PAUL BURA

Poet,  Broadcaster,  Writer

HERNE BAY
The Little Restaurant on the Prom

          A childhood memoir of life before polio, and immediately after, and my magical childhood           adventures in and out of a wheelchair

Chailey Heritage

The bullying went on ceaselessly. I was spat on, full in the face. I was held down with metal chairs whilst my legs were stung with stinging nettles. Sadists and bullies hounded me day and night.

A pile of fresh shit was found in the snooker room. The prefects rounded up the usual suspects and their bare bums were exposed to be inspected for traces of excrement. I was not a usual suspect but I was subjected, none-the-less, to this barbarity and humiliation. I, thank God, was pronounced innocent. But I had had enough. A boy named George threatened to smash my balsa wood plane that I was building. "Go an' see whether Mr Giles is about or I'll smash yer plane!"

I limped off along the corridor as fast as my legs would allow. Mr Giles was nowhere to be seen. I came back into the empty dormitory where George was sitting holding my plane. As I got to the dorm door I said: "I can't find him, George I…." And there was this CRACK. I knew that George had smashed my plane. A rage welled up in me that I had never known before. As I entered the dorm I hurled the ball I was carrying at George. He had never seen me angry before. It bounced off his head whilst I went for him screaming like a demon. He was a bully and allbullies are cowards. I've never seen him move so fast! He must have told the other bullies because I was never troubled again.

Chailey was a hell-hole. But the food was good. Never have I tasted cheese rissoles like the ones at Chailey Heritage. Brown bread and butter were the order of the day. When visitors came it turned to white...

I remember a huge kid with callipers on each leg. He was so huge that he couldn't sit down. Instead he used to stand at the end of our communal, wooden table and eat boiled eggs. He was on a diet.

A kid with a finger sticking out where his arm should have been the other arm hanging uselessly at his side. No-one could play Ping-Pong like he could, nor write as elegantly with his one solitary finger, his shoulder to the paper, his extra large digit coiled around a fountain pen. He was born that way. He didn't know any different. And it didn't matter! It didn't matter to him at any rate.

It was instilled in me not to 'sneak', not to tell of what I saw and experienced. Not even to my parents. "One more day of pain, one more day of sorrow, one more day in this ol' dump, we're goin' home tomorrow," we sang. We sang the song of freedom but not of choice. Maybe I could burst the bonds of sneaking. Maybe I could, and I did.

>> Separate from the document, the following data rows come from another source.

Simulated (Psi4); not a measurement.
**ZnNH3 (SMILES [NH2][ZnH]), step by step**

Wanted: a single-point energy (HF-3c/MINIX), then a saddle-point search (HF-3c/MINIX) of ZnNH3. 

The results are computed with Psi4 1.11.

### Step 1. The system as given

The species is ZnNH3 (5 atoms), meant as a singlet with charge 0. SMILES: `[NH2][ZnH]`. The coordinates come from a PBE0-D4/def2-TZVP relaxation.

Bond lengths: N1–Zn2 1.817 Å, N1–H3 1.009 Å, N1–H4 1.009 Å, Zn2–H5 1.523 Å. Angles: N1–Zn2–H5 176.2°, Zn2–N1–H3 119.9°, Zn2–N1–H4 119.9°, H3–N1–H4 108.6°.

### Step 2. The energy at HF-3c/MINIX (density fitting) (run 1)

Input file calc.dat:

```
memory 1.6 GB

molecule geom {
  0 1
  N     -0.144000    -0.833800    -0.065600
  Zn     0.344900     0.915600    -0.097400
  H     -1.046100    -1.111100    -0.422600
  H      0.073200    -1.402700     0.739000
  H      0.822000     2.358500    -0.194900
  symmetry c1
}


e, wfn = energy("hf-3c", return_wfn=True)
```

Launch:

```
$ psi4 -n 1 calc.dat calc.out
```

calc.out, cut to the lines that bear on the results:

In those days parents had not the choice, choice as to where to send their disabled children. The bonds of legality bit hard. But the authorities hadn't bargained for the Buras. The Buras dug their heels in right up to the ankles. Gundolf House, the school that I had been attending before polio struck, were willing to take me back. This gentle school with gentle teachers: Miss Golding and Miss Daisy who took me to their gentle hearts. I could no longer March to that wind-up gramophone that always seemed to play March of the Tin Soldier. But I could hear it and watch the others without envy. I had, after all, other fish to fry that tasted just as good.